Buy-Sell Agreement 

A Handshake Is Risky Business

Buy-Sell Agreement: Purpose, Problems, and Process

Unfortunately, handshake deals often fail and leave shareholders with few, if any, good options. A Buy-Sell agreement is a very important contract to protect shareholders against this risk. A few key provisions are: providing liquidity at fair terms with reasonable price; a funding mechanism affordable to the firm; restricting who can own shares. The agreement should be in place BEFORE a trigger event occurs (i.e. death, disability, divorce, bankruptcy, and firings to name only a few).

Think of the buy-sell as pre-nuptial agreement among shareholders. Trigger events create a buyer and a seller and the potential for conflict.

The buy-sell is vital for legal, tax, insurance, and valuation contingencies. Yet in our appraisal work many buy-sell agreements are either non-existent or outdated, and fail to address company changes such as ownership, size, valuation metrics, etc. Valuation is a typical focal point in litigation: buyers want a lower price, sellers a higher price. Language that isn’t clear as to level or standard of value, will likely go to court where value gets diluted.

There are three types of buy-sell agreements: formulas, fixed-price, and valuation process. Formulas and fixed-price agreements are easy to understand and less expensive. However, simplicity often fails to capture the economic value of the business. A full valuation process, done by an accredited appraiser, is a much more robust way to understand business value.

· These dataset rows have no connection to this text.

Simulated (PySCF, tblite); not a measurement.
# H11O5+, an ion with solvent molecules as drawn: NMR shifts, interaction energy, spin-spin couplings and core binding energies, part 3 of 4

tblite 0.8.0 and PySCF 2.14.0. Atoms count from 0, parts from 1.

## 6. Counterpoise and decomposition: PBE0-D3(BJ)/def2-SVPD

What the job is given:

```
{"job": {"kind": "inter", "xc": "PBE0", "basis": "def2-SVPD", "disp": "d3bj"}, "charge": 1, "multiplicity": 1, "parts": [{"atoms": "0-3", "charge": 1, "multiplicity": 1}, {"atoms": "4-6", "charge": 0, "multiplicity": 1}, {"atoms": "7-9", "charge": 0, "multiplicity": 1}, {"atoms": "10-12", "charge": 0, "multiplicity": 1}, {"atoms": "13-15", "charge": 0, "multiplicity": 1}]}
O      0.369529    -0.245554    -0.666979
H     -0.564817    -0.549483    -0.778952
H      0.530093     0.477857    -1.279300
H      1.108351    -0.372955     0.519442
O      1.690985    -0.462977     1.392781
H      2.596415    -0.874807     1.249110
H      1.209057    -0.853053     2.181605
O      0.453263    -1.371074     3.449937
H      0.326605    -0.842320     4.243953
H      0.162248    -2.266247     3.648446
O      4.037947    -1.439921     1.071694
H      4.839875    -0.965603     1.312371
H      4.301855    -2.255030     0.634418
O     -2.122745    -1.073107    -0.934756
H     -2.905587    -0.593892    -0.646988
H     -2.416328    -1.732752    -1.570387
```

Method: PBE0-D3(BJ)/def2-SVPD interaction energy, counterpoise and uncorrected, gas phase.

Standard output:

Buy-Sell Agreement Reviews

A buy-sell agreement is a legal document drafted by an attorney. Generally, lawyers aren’t immersed in the nuances of valuation theory and its language. Often they will address valuation with a “multiple” of EBITDA or some other simplied rule of thumb. Simple doesn’t always result in an accurate assessment of business value. We can advise from a business, economic, and valuation perspective recommending changes to areas which could become problematic. It’s a sound practice to have the business valued as industry or economic conditions change. The buy-sell should also be reviewed to ensure it’s current.